Formula to calculate electric potential at point $A$ due to charge at point 1 is,

$V_{{\text{A}}_1}=\frac{k_e{q}_1}{r_1}$

Formula to calculate electric potential at point $A$ due to charge at point 2 is,

$V_{{\text{A}}_2}=\frac{k_e{q}_2}{r_2}$

Substitute $\frac{k_e{q}_1}{r_1}$ for $V_{{\text{A}}_1}$ and $\frac{k_e{q}_2}{r_2}$ for $V_{{\text{A}}_2}$ in equation (I).

$V_{\text{A}}=\frac{k_e{q}_1}{r_1}+\frac{k_e{q}_2}{r_2}$ (2)

$k_e$ is constant.

$q_1$ is charge at any point.1.

$r_1$ is distance between point 1 and point $A$.

$q_2$ is charge at point 2.

$r_2$ is distance between point $A$ and point 2.

Write the formula of Pythagoras theorem to calculate diagonal of square.

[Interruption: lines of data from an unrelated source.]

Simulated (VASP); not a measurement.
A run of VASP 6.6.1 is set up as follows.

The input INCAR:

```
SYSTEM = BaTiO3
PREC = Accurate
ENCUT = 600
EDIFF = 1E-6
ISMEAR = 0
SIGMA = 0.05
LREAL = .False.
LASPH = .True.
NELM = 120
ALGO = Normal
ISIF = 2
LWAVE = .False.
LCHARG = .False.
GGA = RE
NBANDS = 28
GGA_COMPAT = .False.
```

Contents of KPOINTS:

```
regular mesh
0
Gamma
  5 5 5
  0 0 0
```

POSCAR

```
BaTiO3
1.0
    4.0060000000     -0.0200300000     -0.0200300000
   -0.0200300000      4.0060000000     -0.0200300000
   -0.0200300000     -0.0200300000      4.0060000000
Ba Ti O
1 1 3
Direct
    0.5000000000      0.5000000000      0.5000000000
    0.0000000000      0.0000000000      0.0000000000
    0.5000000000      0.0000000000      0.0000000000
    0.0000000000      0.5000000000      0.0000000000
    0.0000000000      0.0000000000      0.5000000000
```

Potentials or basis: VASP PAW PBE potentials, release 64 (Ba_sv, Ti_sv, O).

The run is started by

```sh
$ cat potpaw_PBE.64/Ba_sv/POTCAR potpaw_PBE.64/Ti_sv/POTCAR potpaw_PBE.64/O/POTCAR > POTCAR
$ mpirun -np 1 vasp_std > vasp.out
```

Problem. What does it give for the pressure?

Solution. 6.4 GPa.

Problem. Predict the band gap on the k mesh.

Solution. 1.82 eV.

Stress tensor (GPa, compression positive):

$\begin{array}{c}{r}_2=\sqrt{r_1{}^2+r_1{}^2}\\ =\sqrt{2}{r}_1\end{array}$

Substitute $2\text{cm}$ for $r_1$ in above equation.

$r_2=2\sqrt{2}\text{cm}$

Substitute $9\times {10}^9{\text{Nm}}^2/{\text{C}}^2$ for $k_{\text{e}}$, $+5\text{nc}$ for $q_1\text{or}Q$, $2\text{cm}$ for $r_1$, $+10\text{nC}$ for $q_{\text{2}}\text{or}2Q$ and $2\sqrt{2}\text{cm}$ for $r_2$ in above equation to find electric potential at point $A$ in equation (2).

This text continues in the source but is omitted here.